On Monday, the front page of The Wall Street Journal ran with this headline: "Regrouped al Qaeda Poses Global Threat." The second shortest distance in Washington now runs between an Obama speech and its empirical disproof.
The news, of course, is that 19 U.S. embassies and consulates in Africa and the Middle East will be shuttered until Saturday. This is on account of electronic intercepts of terrorist communications, collected by Edward Snowden's former employers at the National Security Agency and described by Sen. Saxby Chambliss (R., Ga.) as "very reminiscent of what we saw pre-9/11." Vice President Joe Biden has delivered closed-door briefings to Congress; Rep. Peter King (R., N.Y.) has warned the attacks could come in Europe, the U.S., or as "a series of combined attacks"; Sen. Dick Durbin (D., Ill.) calls the threat "a big deal."

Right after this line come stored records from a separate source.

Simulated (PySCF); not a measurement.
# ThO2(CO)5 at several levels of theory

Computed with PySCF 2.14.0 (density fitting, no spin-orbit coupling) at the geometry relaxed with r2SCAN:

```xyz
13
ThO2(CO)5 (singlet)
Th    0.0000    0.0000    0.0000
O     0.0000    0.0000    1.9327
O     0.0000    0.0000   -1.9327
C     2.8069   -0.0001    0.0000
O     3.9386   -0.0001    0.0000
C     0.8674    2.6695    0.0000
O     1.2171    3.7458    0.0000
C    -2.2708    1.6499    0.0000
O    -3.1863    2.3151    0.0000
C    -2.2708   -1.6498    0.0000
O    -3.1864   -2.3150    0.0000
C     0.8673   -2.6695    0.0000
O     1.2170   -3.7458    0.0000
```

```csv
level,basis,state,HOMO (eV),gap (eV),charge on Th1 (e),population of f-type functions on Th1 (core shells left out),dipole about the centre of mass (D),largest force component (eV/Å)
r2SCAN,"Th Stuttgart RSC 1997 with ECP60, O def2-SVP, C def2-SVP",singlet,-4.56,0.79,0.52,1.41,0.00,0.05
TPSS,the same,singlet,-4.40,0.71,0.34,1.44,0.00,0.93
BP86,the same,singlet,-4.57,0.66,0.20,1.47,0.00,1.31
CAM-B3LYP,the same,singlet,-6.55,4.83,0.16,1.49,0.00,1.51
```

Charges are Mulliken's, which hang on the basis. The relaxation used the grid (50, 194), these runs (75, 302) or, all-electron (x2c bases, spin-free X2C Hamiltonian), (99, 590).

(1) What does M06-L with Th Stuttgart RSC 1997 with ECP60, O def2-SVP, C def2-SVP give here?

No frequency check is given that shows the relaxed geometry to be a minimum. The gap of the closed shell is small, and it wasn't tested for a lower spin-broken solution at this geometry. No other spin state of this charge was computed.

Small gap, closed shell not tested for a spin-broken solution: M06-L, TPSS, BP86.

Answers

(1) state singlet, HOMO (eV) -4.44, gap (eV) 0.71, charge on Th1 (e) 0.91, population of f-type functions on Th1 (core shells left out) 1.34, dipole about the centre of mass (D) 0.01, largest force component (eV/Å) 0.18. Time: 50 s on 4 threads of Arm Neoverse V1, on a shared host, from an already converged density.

After 11 years of taking our shoes off at airports, seven years of being forced to throw away tubes of toothpaste and cans of hair spray, five years of assuming the surrender position at the X-ray machine, three years of don't-touch-my-junk anthems, eight seasons of TV's "24" and two seasons of "Homeland," it takes a lot to get Americans worked up about a speculative terrorist threat. If Mr. Durbin says the threat is a big deal, it is.
Then again, it's also a big deal that the executive branch of government has been operating on a contrary set of assumptions. Yes, the president's May speech contained all the required caveats about the abiding terrorist threat and the continued need for vigilance. But the gist of the address was clear, as was its purpose: to declare the war on terror won—or won well-enough—and go home. Facts and analysis were arranged to suit the policy goal. But the facts and analysis were wrong.
Specifically: Mr. Obama believed that killing Osama bin Laden was a strategic victory. In fact, it was mainly a symbolic one (further undercut by his use of it as a political prop). He thought that ending the war in Iraq would help refocus U.S. efforts on Afghanistan. In fact, it showcased America's lack of staying power and gave the Taliban additional motivation to hold out during the president's halfhearted Afghan surge. He thought that substituting the Bush administration's approach to detainees with an approach heavy on drones would earn America renewed goodwill on the Arab street. In fact, there was no goodwill to renew in the first place, and the U.S. is more unpopular in Pakistan and Egypt today than it was six years ago.
He believed that staying out—completely out—of the war in Syria would contain the war to Syria and spare American lives and efforts. In fact, the war has generated a brand new branch of al Qaeda in the Nusra Front, helped regenerate the once-moribund Iraqi branch, and attracted jihadist recruits from Europe who may one day return to put their acquired skills into practice.
Finally, Mr. Obama believed that defeating "core al Qaeda"—the group around Osama bin Laden in Pakistan and Afghanistan—effectively meant defeating al Qaeda, even if a few of its lesser offshoots in Africa or the Arabian Peninsula survived. In fact, al Qaeda was designed not as an organization with subordinate branches, but as a model with multiple franchises—as Burger King not General Motors.
In his speech, Mr. Obama insisted that "not every collection of thugs that labels themselves al Qaeda will pose a credible threat to the United States." Yet if al Qaeda in Mesopotamia, or the Arabian Peninsula, or the Maghreb, or some as-yet unknown al Qaeda affiliate succeeds in bombing a U.S. embassy, taking down an airliner, or engineering a second 9/11, will it matter that the plot was hatched in Yemen or Somalia instead of Pakistan or Afghanistan?
Which brings us to the shortest distance in Washington: the one that runs between an Obama speech and the media's memory of it. The speech at the National Defense University was billed as a major presidential address. A lengthy article in the New York Times, written days later, reported it was a "window into the presidential mind," the result of "an exercise lasting months," a matter not just of Mr. Obama's policy, but of his very legacy.
Yet here we are, not three months later, faced with a threat that makes a comprehensive and vivid mockery of everything the president said. If there's a silver lining here, it's that the administration can put an end to the end of the war on terror without much fear of embarrassment. Better to do so now than in the wake of an attack.
It is in the nature of wisdom that it is only truly learned after it's first been mostly forgotten. The lesson of 9/11 was to not go back to pre-9/11 thinking. We may learn soon enough what price we'll have to pay for the benefit of rediscovering what we knew once before.